July 24, 2012

I am always surprised by the new insights I receive from the award-winning and long-running CBS News television show 60 Minutes.

I was never so surprised, however, than when a recent interview with Glenn Close revealed her naturalness for candid conversation. As a fan of her classic performance as the bunny-boiling lover to Michael Douglas in the movie Fatal Attraction, I was eager to hear this report.

CBS’ Anthony Mason interviewed Close at length about her acting career, her regrets and celebrations and particularly how she got her start in show business.

She related that as an aspiring actor she went to one of her first tryouts for a part on the New York stage. As an unknown, Close attended a 1982 off-Broadway audition, hoping to be cast in the role of Albert Nobbs. She wanted to portray a woman who is disguised as this man in the play called The Singular Life of Albert Nobbs (the basis for the 2011 movie Albert Nobbs also starring Glenn Close).

Close described the time she thought she had flunked this critical audition:

“I was never very good at auditioning. And it’s tricky to go in and for five minutes play this woman who has been invisible as a man.

I stopped the audition and said ‘I’m boring myself so I must be boring you. I’m going to go home.’

My agent called the next day and said they told him it was the most interesting thing that happened all day. So, they wanted me to come back.”

She won the part. The first of many parts, on stage and in such iconic movies as The World According to Garp, The Big Chill, The Natural, 101 Dalmatians , and the TV Show Damages.

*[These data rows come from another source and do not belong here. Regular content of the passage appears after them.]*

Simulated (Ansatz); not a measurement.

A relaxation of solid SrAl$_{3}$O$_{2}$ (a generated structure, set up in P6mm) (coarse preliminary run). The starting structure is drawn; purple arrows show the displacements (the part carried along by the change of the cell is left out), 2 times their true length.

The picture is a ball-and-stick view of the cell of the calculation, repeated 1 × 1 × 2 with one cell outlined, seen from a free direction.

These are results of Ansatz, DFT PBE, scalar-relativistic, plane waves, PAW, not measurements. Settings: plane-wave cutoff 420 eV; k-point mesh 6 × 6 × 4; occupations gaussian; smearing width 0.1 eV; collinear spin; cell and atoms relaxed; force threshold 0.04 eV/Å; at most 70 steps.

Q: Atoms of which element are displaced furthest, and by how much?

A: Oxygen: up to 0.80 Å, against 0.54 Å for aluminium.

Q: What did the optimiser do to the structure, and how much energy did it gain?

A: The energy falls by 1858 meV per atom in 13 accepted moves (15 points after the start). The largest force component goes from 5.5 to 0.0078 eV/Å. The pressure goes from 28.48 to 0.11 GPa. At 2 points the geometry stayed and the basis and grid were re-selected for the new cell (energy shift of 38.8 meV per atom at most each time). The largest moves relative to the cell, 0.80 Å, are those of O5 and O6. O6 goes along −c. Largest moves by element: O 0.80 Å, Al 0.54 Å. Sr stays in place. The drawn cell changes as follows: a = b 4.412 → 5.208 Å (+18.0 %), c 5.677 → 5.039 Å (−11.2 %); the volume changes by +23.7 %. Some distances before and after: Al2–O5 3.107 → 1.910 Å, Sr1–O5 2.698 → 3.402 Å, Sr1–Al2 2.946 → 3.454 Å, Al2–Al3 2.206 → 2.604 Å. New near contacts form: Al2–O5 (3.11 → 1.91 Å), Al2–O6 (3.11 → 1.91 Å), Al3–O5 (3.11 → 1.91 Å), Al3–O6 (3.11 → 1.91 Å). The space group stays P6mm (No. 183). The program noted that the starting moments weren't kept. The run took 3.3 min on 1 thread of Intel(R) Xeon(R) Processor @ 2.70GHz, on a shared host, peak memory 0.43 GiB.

When Close spoke about how boring she thought she was, she anticipated that she had lost the part. In fact, her candor caused her to win the role she desired. In my years studying the phenomenon of being forthright, this result from candor happens more often than you would think.

Close’s example is yet another case where being forthright brings a great outcome. A lesson from a now-multiple Oscar award nominee, winner of three Emmys and three Tonys. Oh, and did you know? A College of William and Mary theater major.